CPUC Singing the Right Tune on SONGS, But Southern California Still Needs to Harmonize to Achieve a Clean Energy Future

rp_Navarro_Lauren.jpgLast week, the California Public Utility Commission (CPUC) finalized an important decision for Southern California’s energy supply following the closure of the San Onofre Nuclear Generating Station (SONGS). The plan emphasizes increased reliance on clean energy in this part of the state – an important step towards a fully realized low-carbon future.

The decision authorized San Diego Gas and Electric and Southern California Edison to procure at least 550 megawatts (MW) of ‘preferred resources,’ which include renewable energy, demand response (a tool that’s used by utilities to reward people who use less electricity during times of “critical,” peak electricity demand), energy efficiency, at least 50 MW of energy storage, and up to 1,000 MW of these resources altogether.

That’s a major step forward, as utilities across the country traditionally rely on large fossil fuel plants to meet regional demand.

However, the CPUC also authorized the procurement of 1,000 MW of power from natural gas generation, demonstrating that Southern California still has a ways to go to reach its clean energy potential.

 In the proposed decision last week, the CPUC recognized the need for a diverse and flexible portfolio of energy tools and resources. By emphasizing the potential of demand-side energy resources to meet Southern California’s reliability needs, the CPUC has essentially launched a new era in the state’s transition to a cleaner, more resilient energy future.

The CPUC should be commended for including ‘preferred resources’ (such as renewable power and energy efficiency) in its decision, and for recognizing the important role demand response resources can play to meet California’s energy needs following the loss of SONGS. Going forward, the CPUC and the utilities should go one step further by seeking to expand and maximize the role of demand response policies – which rely on people, not power plants, to meet electrical demand – including voluntary time-of-use (TOU) pricing in securing the state’s energy future.

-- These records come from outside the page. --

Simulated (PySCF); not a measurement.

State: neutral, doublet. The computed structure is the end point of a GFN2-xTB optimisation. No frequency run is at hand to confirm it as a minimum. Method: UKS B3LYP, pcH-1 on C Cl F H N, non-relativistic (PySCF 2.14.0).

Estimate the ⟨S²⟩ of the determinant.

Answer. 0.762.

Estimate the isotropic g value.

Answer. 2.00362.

Time of use rates, for example, put power in the hands of the customers to determine whether power plants are needed by pricing electricity based on the time of day it is used.  By linking awareness of the cost of energy with smart displays and thermostats, these rates can make a big difference in the need for power plants – and lower your bills, one power plant at a time.  As EDF described in our comments on the proposed decision, if 20 percent of Southern California Edison’s ratepayers adopted voluntary TOU, peak demand would fall by almost 630 megawatts (“MW”), about a third of SONGS capacity.

In fact, if half of Southern California Edison’s residential ratepayers adopted a voluntary TOU electricity pricing structure, this could replace two-thirds of the SONGS’ lost capacity, saving $357 million per year. By including increasing demand response resources, such as TOU, in the CPUC’s long-term plans, the state can avoid being locked into environmentally risky – and expensive – fossil fuels.

By replacing a chunk of capacity from SONGS with renewable energy, energy storage, demand response, and other smart energy resources, the CPUC highlights an important priority for the state in the coming decades. This should be the beginning, not the end, of Southern California’s push to adopt preferred resources and diversify its energy mix in order to usher in a clean, sustainable, and healthy future.